Stellar-MADE project
Pedro Poblete
Summary of my career
I am currently a postdoctoral researcher at the université Grenoble Alpes and part of the Stellar-MADE project at IPAG/CNRS (France). My academic record started in Chile at the Pontificia Universidad Católica de Chile, where I obtained my Bachelor’s and Master’s degrees in Astrophysics in 2017 and 2019, respectively. Afterward, I entered the Ph.D. program in astrophysics at the Friedrich-Schiller-Universitat Jena (Germany), which was completed in 2023. In my whole career, I have studied the field of planetary formation; in Chile, I learned about the Protoplanetary Discs by doing computational simulations and modeling, and in Germany, I did my thesis on Debris Disc dynamics. These topics allowed me to develop skills in data analysis and the management of hydrodynamical and N-body simulations.
The planetary formation process begins with the star formation. When the molecular gas cloud collapses, a disc surrounding the proto-star is also formed. That disc is the so-called protoplanetary disc, which is a mixture of solid and gaseous material, the latter being dominant. When the gas vanishes, the remains are mainly solids: dust, planetesimals, and planets. The resulting disc is now called the Debris Disc.
I led a team to explore the nature of the protoplanetary discs AB Aurigae and HD 169142 (see Poblete et al. 2020, 2022 respectively). I employed the SPH code PHANTOM to reproduce the disc features by adding a stellar binary. Finally, those models were tested against their respective ALMA observations via millimetre wavelength synthetic images, CO maps, and kinematic maps created by MCFOST. The studies of both systems were direct sequels to my first work that explored the effect of inclined stellar binaries on the disc’s morphology through the same hydrodynamic code (Poblete, Cuello & Cuadra 2019).

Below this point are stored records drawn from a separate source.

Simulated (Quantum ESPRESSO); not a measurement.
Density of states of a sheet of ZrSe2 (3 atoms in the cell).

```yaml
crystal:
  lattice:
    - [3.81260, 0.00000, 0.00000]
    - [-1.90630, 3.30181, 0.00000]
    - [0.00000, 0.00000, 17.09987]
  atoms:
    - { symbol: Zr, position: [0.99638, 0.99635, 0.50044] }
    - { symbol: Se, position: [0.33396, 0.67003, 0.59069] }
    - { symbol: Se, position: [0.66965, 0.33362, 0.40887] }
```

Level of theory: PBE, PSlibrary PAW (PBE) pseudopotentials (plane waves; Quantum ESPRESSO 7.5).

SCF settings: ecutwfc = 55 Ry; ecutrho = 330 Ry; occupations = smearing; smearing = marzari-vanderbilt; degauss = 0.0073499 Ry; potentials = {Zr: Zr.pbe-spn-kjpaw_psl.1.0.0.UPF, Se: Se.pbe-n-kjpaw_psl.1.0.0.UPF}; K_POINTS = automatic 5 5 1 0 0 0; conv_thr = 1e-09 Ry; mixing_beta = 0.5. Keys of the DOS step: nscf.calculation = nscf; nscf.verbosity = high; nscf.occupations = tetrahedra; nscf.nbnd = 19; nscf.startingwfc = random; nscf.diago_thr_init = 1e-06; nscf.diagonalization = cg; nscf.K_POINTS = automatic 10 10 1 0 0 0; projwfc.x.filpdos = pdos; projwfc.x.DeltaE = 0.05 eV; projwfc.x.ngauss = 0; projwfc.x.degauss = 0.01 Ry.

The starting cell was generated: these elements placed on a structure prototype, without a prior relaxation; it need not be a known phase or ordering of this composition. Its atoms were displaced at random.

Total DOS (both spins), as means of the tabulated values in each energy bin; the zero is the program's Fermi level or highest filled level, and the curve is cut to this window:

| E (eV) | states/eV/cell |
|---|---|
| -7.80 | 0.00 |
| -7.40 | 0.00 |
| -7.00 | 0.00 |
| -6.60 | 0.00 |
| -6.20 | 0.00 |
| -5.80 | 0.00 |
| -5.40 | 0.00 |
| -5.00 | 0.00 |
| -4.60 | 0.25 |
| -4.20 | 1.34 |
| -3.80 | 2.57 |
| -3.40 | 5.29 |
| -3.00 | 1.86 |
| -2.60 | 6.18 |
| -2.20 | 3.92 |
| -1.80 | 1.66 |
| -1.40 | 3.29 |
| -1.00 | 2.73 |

My doctoral thesis explored the impact of inclined planets on self-gravitating discs. The novel aspect was to study the impact of the disc’s self-gravity. Past works had only considered the test particle approximation or just the feedback between the disc and the planet. They assumed that self-gravity does not matter, but actually, it does and strongly affects the interpretation of observations. I employed the N-body integrator REBOUND to perform my set of simulations along with analytical models to approach the problem. The results show the importance of considering the self-gravity for the cohesion of the disc against a perturbing planet (Poblete et al. 2023).
Ongoing research
As a member of the Stellar-MADE team, I work on studying Protoplanetary Discs in multiple stellar systems, particularly in developing models employing the novel hybrid numerical tool PHANTOM-MCFOST. Besides, I work in dust dynamics planetary architecture, and projects related to the debris disc phase.
Recent highlight
My latest article was on Self-gravity of debris discs can strongly change the outcomes of interactions with inclined planets.